Thursday, January 12, 2012

In Defense of a Scandalous Fashion

Every now and then from the vasty brilliance of a great mind some inane, foolish, or just plain wrong opinion will emerge, reminding us all that even the most brilliant of men are still human. Aristotle and infanticide. St. Thomas Aquinas and the Immaculate Conception. C.S. Lewis and the Catholic Church. You can certainly come up with your own examples.

When I was a little bit younger this used to worry me. After all, if great philosophers and theologians could make mistakes, how much more likely was it that I was wrong in some of my most cherished opinions? Then I told myself what the heck, and decided that as long as I'd mulled a thing over and was pretty sure I was right I might as well say what I thought. Everybody else does it, jah?

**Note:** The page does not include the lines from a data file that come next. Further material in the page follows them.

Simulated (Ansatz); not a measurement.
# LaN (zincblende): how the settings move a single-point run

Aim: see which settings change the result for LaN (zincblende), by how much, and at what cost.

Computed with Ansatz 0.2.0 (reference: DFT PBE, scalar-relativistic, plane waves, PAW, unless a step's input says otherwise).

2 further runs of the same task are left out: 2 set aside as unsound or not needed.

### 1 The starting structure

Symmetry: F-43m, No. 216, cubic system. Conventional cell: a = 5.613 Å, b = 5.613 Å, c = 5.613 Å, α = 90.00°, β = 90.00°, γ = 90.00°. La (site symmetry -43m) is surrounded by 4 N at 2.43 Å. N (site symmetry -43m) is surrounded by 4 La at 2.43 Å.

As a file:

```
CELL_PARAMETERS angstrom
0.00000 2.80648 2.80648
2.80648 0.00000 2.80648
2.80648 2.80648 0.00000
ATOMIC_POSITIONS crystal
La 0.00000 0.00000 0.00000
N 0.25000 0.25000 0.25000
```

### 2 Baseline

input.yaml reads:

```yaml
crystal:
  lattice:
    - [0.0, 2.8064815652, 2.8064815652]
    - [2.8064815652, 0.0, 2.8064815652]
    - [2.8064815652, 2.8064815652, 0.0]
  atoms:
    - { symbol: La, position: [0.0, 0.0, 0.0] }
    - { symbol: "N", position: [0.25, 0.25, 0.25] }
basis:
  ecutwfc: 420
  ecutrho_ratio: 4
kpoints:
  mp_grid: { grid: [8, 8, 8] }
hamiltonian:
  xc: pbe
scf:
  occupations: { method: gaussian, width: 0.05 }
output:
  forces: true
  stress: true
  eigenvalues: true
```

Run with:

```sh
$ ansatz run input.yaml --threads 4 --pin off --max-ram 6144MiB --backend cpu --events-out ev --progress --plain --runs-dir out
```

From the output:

But every now and then I find myself so out of step with other usually reasonable people that I find myself reassessing an opinion. If C.S. Lewis and Aristotle could be wrong, why not me? Every great thinker has a blind spot, a prejudice, a beam to which their enemies’ follies are but motes. These past few weeks have helped me to uncover mine: Bare Shoulders.

Don't try this at home.

Let me be clear (in despite of the lovely, confusing, but not wholly virtuous Deborah Kerr): I speak not of completely bare shoulders, or even of mostly bare shoulders, that suspenseful gravity-defying look that seems to work well on screen but strikes me as a wee bit too daring for real life. No, I speak of the little half-moon of bare shoulder that occurs when a girl (or guy; we must be fair) wears a sleeveless shirt. Just to be clear, we'll call it "sleevelessness". Apparently, according to some traditionally religious people, it is borderline inadvisable to go sleeveless in general, and pretty much a no-no to go sleeveless in church. To be sure, I’ve encountered this other places as well. Costco, for instance, won’t let its food sample servers go sleeveless. (Before anyone gushes over how family-friendly that makes them, let me tell you that it has zero to do with modesty and everything to do with the USDA.) My beloved alma mater, which trumpets a list of rules that warms my heart (e.g., single-sex dorms, curfew, and a no-movies-except-on-weekends policy) had one rule that always irked me: no sleeveless tops in class or chapel.

What, may I ask, is so terrifying about the top of a female arm? If there something dragonish about a lady who wears a modest Laura Ashley sundress and a big straw hat to Mass? Will I be tempting my coworkers if I forget to put that sweater back over my sleevelessness before heading for the water cooler? Seriously? It’s not as if there’s anything particularly feminine about shoulders. Men have them too, last time I checked—metaphorically less available, to be sure, but anatomically quite in place. Are shoulders blazingly attractive in women? More so than, say, hands or eyes? (Hey—maybe that’s the real reason behind Miss Hepburn’s gloves and glasses!)

But then again—no sleeves ...

Of course, there is the counterexample of the midriff. I understand why modest women want to cover that even in beachwear, while men are allowed more exposure. For one thing, visually speaking, covering only a woman’s distinctively feminine parts actually draws more attention to those very parts. But I fail to see how baring part of the shoulder draws attention to anything except ... part of the shoulder. My gracious, what a big biceps you have … ? Nope. Don’t see it. A bit of shoulder peeking out from a white chapel veil is shocking because it’s rare, not because it’s wrong; sultry because it’s scandalous, not scandalous because it’s sultry.

So, until the day when it is demonstrated otherwise to me, I will continue to hold to the bear shoulder as an innocent, natural display of a body part that—unlike, say, the tongue—never did anyone much harm. And I will continue to bare my shoulders proudly. After all, there’s not much the First Lady and I have in common, and I’ll take what I can get.


  1. Haha, I think I agree with you in general. Is this a fashion blog now?

  2. I decline to answer on the grounds that it might embarrass me.